Nick Clegg has hit out at a respected economic think tank after it dismissed the coalition's claims that the pain of public spending cuts had been spread fairly.
The Deputy Prime Minister said the Government "fundamentally" disagreed with the Institute for Fiscal Studies (IFS) and described its measure of fairness as "a complete nonsense".
The IFS insisted £81 billion of cuts unveiled by Chancellor George Osborne would hit the poorest harder than most of the better off. Its intervention undermined the Government's efforts to present the spending review as fair, a test that ministers have been at pains to stress that the plans meet.
In an interview with The Guardian, Mr Clegg said the IFS had "airbrushed" out many of the aspects of state provision upon which poorer people depend. "We just fundamentally disagree with the IFS," he said. "It goes back to a culture of how you measure fairness that took root under Gordon Brown's time, where fairness was seen through one prism and one prism only which was the tax and benefits system.
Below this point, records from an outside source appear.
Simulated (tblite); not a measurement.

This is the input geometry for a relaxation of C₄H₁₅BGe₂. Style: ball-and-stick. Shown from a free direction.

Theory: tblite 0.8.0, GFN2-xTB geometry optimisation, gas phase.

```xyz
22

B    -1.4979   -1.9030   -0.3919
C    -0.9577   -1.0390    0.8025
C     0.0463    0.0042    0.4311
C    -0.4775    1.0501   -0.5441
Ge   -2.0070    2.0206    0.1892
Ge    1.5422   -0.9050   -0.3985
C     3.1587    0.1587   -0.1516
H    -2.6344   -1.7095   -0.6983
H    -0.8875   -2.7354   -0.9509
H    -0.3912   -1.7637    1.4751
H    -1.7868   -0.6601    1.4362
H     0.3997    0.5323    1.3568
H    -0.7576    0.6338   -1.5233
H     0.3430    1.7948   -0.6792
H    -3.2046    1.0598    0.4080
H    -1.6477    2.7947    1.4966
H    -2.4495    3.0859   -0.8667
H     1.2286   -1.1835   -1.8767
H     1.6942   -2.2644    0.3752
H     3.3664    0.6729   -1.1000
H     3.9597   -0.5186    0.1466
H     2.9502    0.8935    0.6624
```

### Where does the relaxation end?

"It is a complete nonsense to apply that measure, which is a slightly desiccated Treasury measure. People do not live only on the basis of the benefits they receive. They also depend on public services, such as childcare and social care. All of those things have been airbrushed out of the picture by the IFS." He insisted that "the richest are paying the most", adding: "Those who say otherwise are not being very straight with people and frankly they are frightening people."
Mr Osborne's cuts package was backed by the Organisation for Economic Cooperation and Development (OECD) which described them as "tough, necessary and courageous".
Media baron Rupert Murdoch also backed the Government's tough line on the public finances, urging the coalition to "stay the political course". The chairman and chief executive of News Corporation said the coalition - like Margaret Thatcher - "must not be for turning".
But a YouGov poll for The Sun revealed uncertainty among the public about whether the cuts would be good or bad for the economy. While a majority of voters felt the cuts were unavoidable, 41% thought they would be good for the economy while another 41% said they would be bad.
Meanwhile, the TUC has echoed the IFS, saying the poorest 10% of households will be hit 15 times harder than the richest 10%.
The TUC said a study of how different groups benefit from public services revealed that people with annual pay below £10,200, will suffer reductions in spending on services equivalent to 29.5% of their income. In contrast, the richest 10% will lose services worth just 2% of their net income, the equivalent of £1,506 a year, said the union organisation.